To meet the covering Index, but we don’t want move new column into non-clustered index, we can use “Included columns“. It will keep non index in the leaf node of the index.
CREATE NONCLUSTERED INDEX [ix_Customer_Email] ON [dbo].[Customers]
(
[Last_Name] ASC,
[First_Name] ASC
)
INCLUDE ( [Email_Address]) WITH (PAD_INDEX = OFF, STATISTICS_NORECOMPUTE = OFF, SORT_IN_TEMPDB = OFF, IGNORE_DUP_KEY = OFF, DROP_EXISTING = OFF, ONLINE = OFF, ALLOW_ROW_LOCKS = ON, ALLOW_PAGE_LOCKS = ON) ON [PRIMARY]
11. Schema Binding. schema binding is used for view and function. Objects that are referenced by schema bound objects cannot have their definition changed. it can also significantly increase the performance of user defined functions
CREATE FUNCTION dbo.GetProductStatusLabel
(
@StatusID tinyint
)
RETURNS nvarchar(32)
WITH SCHEMABINDING
AS
BEGIN
RETURN (SELECT Label FROM dbo.ProductStatus WHERE StatusID = @StatusID);
END
12. Table/Index partitioning. If you are working on Azure or cluster platform, please skip this. The HDFS has already helps you to complete similar thing. But if you still work on-prem, table partitioning will help to improve performance a lot. Essentially, table partitioning is creating more than one filegroup to improve its I/O. There are four steps to create partition for table or index. A. Add filegroups and files
-- Adds four new filegroups to the AdventureWorks2012 database
ALTER DATABASE AdventureWorks2012
ADD FILEGROUP test1fg;
GO
ALTER DATABASE AdventureWorks2012
ADD FILEGROUP test2fg;
-- Adds one file for each filegroup.
ALTER DATABASE AdventureWorks2012
ADD FILE
(
NAME = test1dat1,
FILENAME = 'C:\Program Files\Microsoft SQL Server\MSSQL13.MSSQLSERVER\MSSQL\DATA\t1dat1.ndf',
SIZE = 5MB,
MAXSIZE = 100MB,
FILEGROWTH = 5MB
)
TO FILEGROUP test1fg;
ALTER DATABASE AdventureWorks2012
ADD FILE
(
NAME = test2dat2,
FILENAME = 'C:\Program Files\Microsoft SQL Server\MSSQL13.MSSQLSERVER\MSSQL\DATA\t2dat2.ndf',
SIZE = 5MB,
MAXSIZE = 100MB,
FILEGROWTH = 5MB
)
TO FILEGROUP test2fg;
GO
B. Add partition function: how map to the partitions based on column’s value
-- Creates a partition function called myRangePF1 that will partition a table into four partitions
CREATE PARTITION FUNCTION myRangePF1 (int)
AS RANGE LEFT FOR VALUES (100) ;
GO
C. Add partition scheme: map the partition function to filegourps.

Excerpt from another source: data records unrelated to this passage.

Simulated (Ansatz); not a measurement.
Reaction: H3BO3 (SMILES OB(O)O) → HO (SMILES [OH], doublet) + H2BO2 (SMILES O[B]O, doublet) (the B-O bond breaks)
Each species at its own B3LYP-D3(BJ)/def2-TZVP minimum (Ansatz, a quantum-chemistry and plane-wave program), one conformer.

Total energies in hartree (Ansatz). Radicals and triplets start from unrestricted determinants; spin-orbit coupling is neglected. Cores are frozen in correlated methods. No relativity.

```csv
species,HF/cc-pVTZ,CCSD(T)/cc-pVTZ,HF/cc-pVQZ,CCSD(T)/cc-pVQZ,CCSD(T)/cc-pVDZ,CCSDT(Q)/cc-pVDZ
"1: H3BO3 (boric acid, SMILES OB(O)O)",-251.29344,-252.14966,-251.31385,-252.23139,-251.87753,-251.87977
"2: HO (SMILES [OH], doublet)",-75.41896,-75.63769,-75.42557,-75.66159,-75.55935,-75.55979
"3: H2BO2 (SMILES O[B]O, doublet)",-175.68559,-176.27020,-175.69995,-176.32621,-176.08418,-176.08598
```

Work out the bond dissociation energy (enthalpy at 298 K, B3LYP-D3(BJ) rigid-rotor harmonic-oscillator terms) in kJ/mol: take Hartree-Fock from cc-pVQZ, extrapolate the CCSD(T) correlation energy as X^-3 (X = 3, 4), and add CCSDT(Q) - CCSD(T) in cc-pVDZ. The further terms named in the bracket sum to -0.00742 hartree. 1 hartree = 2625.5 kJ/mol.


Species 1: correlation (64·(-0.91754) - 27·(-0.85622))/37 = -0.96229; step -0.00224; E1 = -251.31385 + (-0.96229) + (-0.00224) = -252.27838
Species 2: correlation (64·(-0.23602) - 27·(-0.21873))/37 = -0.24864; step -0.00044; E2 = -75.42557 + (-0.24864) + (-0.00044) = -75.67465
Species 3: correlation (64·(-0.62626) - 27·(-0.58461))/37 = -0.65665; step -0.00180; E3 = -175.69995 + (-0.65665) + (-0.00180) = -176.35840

-- Creates a partition scheme called myRangePS1 that applies myRangePF1 to the four filegroups created above
CREATE PARTITION SCHEME myRangePS1
AS PARTITION myRangePF1
TO (test1fg, test2fg) ;
GO
D. participating column: partition function uses it to perform partition
-- Creates a partitioned table called PartitionTable that uses myRangePS1 to partition col1
CREATE TABLE PartitionTable (col1 int PRIMARY KEY, col2 char(10))
ON myRangePS1 (col1) ;
GO
13. Defragmentation. According to Mircorsoft suggestion, if fragment greater than 30%, we need to rebuild index, if between 5% – 30%, we need to reorganize index. We can use sys.dm_db_index_physical_stats to check the avg_fragmentation_in_percent.
-- use sys.dm_db_index_pysical_stats to check fregmanet
select * from sys.dm_db_index_physical_stats(DB_ID(N'AdventureWorks2017'),OBJECT_id(N'AdventureWorks2017.Person.Person'),-1,null,'detailed')
-- Check avg_fragmentation_in_percent
-- if this percent
--> 5% and < = 30%
ALTER INDEX REORGANIZE
--> 30%
ALTER INDEX REBUILD WITH (ONLINE = ON) 1
14. Other convenient code.
-- get all column names of spec table
sp_coulumns table_name, table_owner
-- Object Dependencies
sp_depends table_name, table_owner
-- convert if fail
Try_Convert(data_ype(length), expression, style)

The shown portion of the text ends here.